Band recording

Geeman

New member
Geeman here . I'm fairly new this is only about my 4th post. I'm trying to record a 4 piece guitar band on a tascam porta 02 ministudio. My problem is synchronization: I recorded the lead and rhythm guitars on 2 separate tracks then I put the bass over them on a 3rd track and vocals on a 4th. I then bounced the mix onto one track giving me 3 tracks for drums, but when it came to recording the drums we couldn't get them to match the other tracks due to bad timing on the 1st recorded track (rhthym) the bass and lead were able to compromise but it made a drum recording virtually impossible. We had only discovered the timing mistake while recording the drums, at that stage I had spent 10hrs on recording (8hrs of fuck-ups, 2hrs quality recording) I was too pissed off to start from scratch and wanted to sort the problem out before the next session. Is there a certain order in which to record individual instruments e.g. drums first, or do we have to use a metronome to synchronize everything. Could someone please help out - I don't know an awful lot about band recordings so any tips would be useful, I've already read the posts on this forum and find them really beneficial especially instrument micing posts.
-thanks, Geeman
P.S. I'm planning on converting my p.c. to a digital multi-tracker but am unsure of what epuipment I have to get I'll have a post on the computer recording and souncard forum.
 
Hey Geeman there. yep! Drums are what 99.9999999999999999999999999% of the time will come first. The best thing is to record the whole band at once if this is possible. With this, if you plan to do a lot of overdubs, then seperation of the instruments is critical. or...

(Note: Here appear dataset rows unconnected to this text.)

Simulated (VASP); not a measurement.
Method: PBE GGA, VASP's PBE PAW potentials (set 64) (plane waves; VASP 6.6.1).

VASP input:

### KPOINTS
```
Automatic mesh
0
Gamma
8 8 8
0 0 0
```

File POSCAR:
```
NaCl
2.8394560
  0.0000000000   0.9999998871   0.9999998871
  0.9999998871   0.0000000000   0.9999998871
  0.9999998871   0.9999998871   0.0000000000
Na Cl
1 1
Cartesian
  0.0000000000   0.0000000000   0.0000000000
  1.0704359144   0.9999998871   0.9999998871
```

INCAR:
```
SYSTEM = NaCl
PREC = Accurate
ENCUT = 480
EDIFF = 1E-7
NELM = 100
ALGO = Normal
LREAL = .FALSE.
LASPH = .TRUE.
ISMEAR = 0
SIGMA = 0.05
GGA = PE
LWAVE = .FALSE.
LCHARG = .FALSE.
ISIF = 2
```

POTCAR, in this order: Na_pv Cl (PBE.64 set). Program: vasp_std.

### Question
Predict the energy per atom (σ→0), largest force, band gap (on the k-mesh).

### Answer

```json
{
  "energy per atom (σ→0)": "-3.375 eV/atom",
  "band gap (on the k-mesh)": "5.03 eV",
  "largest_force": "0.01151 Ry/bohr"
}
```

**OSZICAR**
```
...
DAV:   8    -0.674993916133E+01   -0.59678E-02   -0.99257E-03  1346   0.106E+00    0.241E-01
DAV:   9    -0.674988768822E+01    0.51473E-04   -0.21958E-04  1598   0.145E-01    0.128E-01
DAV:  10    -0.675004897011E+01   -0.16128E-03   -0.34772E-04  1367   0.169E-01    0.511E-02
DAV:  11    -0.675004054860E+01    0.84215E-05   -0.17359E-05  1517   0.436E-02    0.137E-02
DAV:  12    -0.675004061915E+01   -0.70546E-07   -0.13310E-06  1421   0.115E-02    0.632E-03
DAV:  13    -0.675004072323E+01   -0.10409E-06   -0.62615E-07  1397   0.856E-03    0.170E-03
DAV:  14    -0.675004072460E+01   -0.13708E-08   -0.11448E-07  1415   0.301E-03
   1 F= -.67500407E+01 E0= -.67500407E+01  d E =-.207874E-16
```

Try recording the bass and drums first, or maybe even the drums and rhythem guitar first, what ever will give you a good foundation.

Just have a little patience, if you're anything like the rest of us, you'll always be "starting over".

-jhe
 
Try recording a metronome on 1 track 1st,and play to that.It should help keep things in time so you won't have such a hard time later.You could also try recording the drums with mics while you play guitar tthru a POD or ZOOM thingy onto another track.At least that way you'll be out of meter somewhat together!Cheers!
 
Thanks for the advice I'll give both of them a shot. I'm hearing an awful lot about the POD for recording can you use as a preamp and effects module all at once? Oh yeah, if I'm using a direct box to record bass do I run the bass through a preamp then into the DI or do I just plug the bass into the DI?